The A/A Test: What You Need to Know

Sure, we all know what an A/B test can do. But what is an A/A test? How is it different?

With an A/B test, we know that we can take a webpage (our “control”), create a variation of that page (the new “variant”), and deliver those two distinct experiences to our website visitors in order to determine the better performer. Also known as split-testing, the A/B test process compares the performance of the original versus the variant, according to a set list of metrics, to learn which of the two produced better results. 

Thanks to experimentation platforms, such as Optimizely Web Experimentation, many of us also recognize the undeniable value of being able to test two variations of a web page without any alterations to back-end code. Talk about speed-to-value!
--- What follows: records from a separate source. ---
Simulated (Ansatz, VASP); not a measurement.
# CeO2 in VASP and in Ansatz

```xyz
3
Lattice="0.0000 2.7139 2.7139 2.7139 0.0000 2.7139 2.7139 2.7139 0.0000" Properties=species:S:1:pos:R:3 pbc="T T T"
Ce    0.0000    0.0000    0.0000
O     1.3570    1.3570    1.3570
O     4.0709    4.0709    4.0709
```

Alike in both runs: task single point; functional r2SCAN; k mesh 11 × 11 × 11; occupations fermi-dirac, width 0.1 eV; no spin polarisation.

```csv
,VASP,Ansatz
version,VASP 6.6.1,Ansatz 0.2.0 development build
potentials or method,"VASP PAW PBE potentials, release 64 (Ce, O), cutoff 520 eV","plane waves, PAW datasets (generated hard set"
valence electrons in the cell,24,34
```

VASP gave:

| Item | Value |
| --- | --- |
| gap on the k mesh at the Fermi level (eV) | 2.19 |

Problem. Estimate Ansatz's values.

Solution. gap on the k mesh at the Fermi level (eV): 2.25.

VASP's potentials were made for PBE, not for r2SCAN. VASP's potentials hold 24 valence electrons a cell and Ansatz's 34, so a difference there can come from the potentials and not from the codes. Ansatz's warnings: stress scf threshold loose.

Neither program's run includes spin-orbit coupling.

So then, what is an A/A test? And why do we need to incorporate this type of “test” into the planning and strategy phases of our experimentation program?

What is an A/A test?

The A/A test comes before all other tests on the experimentation platform to essentially serve as the practice run of your experimentation program. Unlike an A/B test, the A/A test does not create a variation from the original webpage. Instead, the A/A model tests the original webpage against a copy of itself in order to check for any issues that could potentially arise before an actual test is conducted on the platform.

So, while an A/B test compares two different versions of a webpage (no matter how minor the difference between the two); an A/A test compares two versions of a webpage that are exactly the same. There is no difference between the control or the variant in an A/A test (Version A = Version A). You are basically testing a webpage against itself!

Of course, that begs the question...

Why is an A/A Test Useful?

The purpose of the A/A test is primarily two-fold:

  1. Platform-level: To test the functionality of the web experimentation platform 
  2. Experiment-level: To test the validity of data capture and test setup

An A/A test, therefore, gives you assurance that your platform is ready to conduct your experimentation program before it is put into widespread use.

When to Use an A/A test

The A/A test should, therefore, be the first test that you launch immediately following the implementation of the Optimizely Javascript tag on the website. 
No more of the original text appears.